The task force apparently is intent on promoting a culture of snitching in order to combat the culture of doping in college sports. One of the top recommendations involves the establishment of a “snitch line” that players and coaches can call anonymously and rat out players who may be using steroids. The President and Chief Executive Officer of the CCES recognized the Orwellian word play required to convince everyone that a snitch line is not really a snitch line but “part of a comprehensive fight against doping”.

Paul Melia is the president and Chief Executive Officer for the Canadian Centre for Ethics in Sport (CCES), the body that administers drug testing for athletes. He says tip lines have had mixed results in the world of sport, but it’s something Canada now needs.

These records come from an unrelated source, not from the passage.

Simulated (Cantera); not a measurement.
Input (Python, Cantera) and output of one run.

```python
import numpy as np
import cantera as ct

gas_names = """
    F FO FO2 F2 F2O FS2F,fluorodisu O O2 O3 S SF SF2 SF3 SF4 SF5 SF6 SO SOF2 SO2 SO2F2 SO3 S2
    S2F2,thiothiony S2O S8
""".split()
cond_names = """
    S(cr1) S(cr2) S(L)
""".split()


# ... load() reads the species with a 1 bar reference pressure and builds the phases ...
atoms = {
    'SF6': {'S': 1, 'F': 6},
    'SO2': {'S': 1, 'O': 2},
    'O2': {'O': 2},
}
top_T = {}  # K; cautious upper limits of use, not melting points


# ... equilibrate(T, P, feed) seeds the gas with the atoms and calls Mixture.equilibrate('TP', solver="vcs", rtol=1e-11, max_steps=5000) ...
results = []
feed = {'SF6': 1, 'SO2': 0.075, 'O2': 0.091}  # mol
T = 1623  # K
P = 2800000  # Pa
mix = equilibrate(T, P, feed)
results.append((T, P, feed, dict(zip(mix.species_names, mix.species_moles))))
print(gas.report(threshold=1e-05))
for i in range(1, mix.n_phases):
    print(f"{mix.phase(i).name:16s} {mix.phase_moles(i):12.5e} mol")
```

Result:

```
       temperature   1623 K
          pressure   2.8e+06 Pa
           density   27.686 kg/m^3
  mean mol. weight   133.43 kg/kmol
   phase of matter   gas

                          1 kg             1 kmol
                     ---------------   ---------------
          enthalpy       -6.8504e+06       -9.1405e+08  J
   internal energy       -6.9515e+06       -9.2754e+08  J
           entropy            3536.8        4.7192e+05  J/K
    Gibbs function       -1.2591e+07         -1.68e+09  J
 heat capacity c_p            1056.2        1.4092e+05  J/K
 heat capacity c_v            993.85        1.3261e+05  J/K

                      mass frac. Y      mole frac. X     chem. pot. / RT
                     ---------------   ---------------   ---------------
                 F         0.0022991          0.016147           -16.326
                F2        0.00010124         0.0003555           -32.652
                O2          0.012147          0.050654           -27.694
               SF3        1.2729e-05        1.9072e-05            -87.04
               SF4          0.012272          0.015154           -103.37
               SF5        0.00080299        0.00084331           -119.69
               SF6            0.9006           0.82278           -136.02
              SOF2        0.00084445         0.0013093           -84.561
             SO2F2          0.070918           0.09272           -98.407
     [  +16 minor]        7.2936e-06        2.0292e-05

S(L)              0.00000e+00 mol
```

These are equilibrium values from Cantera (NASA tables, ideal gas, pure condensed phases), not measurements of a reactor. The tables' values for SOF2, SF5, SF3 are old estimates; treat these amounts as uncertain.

“The way you set up this line needs to be carefully thought out, so that you don’t create the impression that it is a snitch line but rather part of a comprehensive fight against doping in sport,” Melia says.

In addition, the task force proposes that players who test positive for steroids and/or are otherwise caught doping should be rewarded for “snitching” with reduced bans. The more players they rat out, the lesser penalties they receive. However, convincing those involved that “snitching” isn’t really “snitching” but a “part of a comprehensive fight against doping” is quite a big challenge for administrators.

Last year, when the CCES began investigating the scandal in Waterloo, the organization offered any player involved in doping a reduced sanction in return for information.

But none of the nine implicated in the scandal took them up on the offer. In fact, some on the football team were upset at the drug testers for even asking.

“[It’s] almost as if [they] viewed athletes willing to use doping agents as, you know, they’re putting themselves at risk in terms of being caught – but they were willing to do that for the team and in some distorted way that became something they admired,” Melia says.

“[The clean players say] I’m not going to rat out my teammate. They’re willing to do that for the team and I’m not going to break code of silence we’ve all implicitly agreed to as being part of this team.”

Does anyone think promoting a “culture of snitching” is the solution to doping in sports?